CHARLESTON – In a fireworks display two days before America's birthday, the West Virginia Supreme Court of Appeals launched asbestos suits of more than 1,000 railroad workers into the sky so they can fall where they belong.
The Justices affirmed Circuit Judge Arthur Recht of Wheeling, who dismissed mass suits against railways CSX and Norfolk Southern so plaintiffs can sue elsewhere.
They rejected a Pittsburgh lawyer's plea that the U.S. Constitution affords every American the right to sue in West Virginia regardless of any connection to the state.
They chose not to apply a 2006 decision, Morris v. Crown Equipment, granting West Virginia jurisdiction in a dispute from another state.
In Morris, they wrote, the roster of defendants included a West Virginia corporation.
Without that connection, they decided, Morris did not apply to the asbestos suits.
Scott Marshall, Robert Daley and Aaron Rihn, of Robert Pierce and Associates in Pittsburgh, filed the suits in various courts on behalf of more than 1,000 railroad workers.
They asserted claims under the Federal Employers' Liability Act, which grants broad latitude in fixing jurisdiction for workers in motion.
The Supreme Court of Appeals consolidated the suits in Kanawha Circuit Court and assigned them to Recht as visiting judge for asbestos cases.
The railways moved to dismiss, and the motion remained pending while the Supreme Court of Appeals thrashed out its opinion in Morris.
Recht granted the motion, ruling that Morris did not apply.

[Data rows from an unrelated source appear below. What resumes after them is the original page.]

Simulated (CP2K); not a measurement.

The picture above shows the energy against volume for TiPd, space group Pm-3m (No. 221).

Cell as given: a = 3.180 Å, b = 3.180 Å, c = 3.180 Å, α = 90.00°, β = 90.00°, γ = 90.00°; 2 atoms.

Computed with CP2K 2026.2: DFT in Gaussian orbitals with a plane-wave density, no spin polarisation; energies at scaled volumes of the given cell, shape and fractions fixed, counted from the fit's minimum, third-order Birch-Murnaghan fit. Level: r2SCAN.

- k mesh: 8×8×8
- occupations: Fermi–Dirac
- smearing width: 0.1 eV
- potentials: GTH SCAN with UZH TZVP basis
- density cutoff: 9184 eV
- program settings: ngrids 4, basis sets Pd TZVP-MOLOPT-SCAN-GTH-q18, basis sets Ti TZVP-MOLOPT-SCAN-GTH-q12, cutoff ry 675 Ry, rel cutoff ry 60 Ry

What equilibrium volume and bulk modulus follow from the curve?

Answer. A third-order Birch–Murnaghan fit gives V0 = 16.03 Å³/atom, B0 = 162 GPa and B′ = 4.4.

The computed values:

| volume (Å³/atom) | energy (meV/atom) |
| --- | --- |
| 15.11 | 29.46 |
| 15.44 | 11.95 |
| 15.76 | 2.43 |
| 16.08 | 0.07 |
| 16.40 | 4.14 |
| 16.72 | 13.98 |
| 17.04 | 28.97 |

Plaintiffs appealed, quoting from the U. S. Constitution that "Citizens of each State shall be entitled to all Privileges and Immunities of Citizens in the several States."
The Justices rejected that argument and declared they found nothing in federal law imposing a duty on Recht to hear the claims.
Luke Lafferre, Alicia Deligne and Marc Williams of Huddleston Bolen in Huntington represented CSX and Norfolk Southern.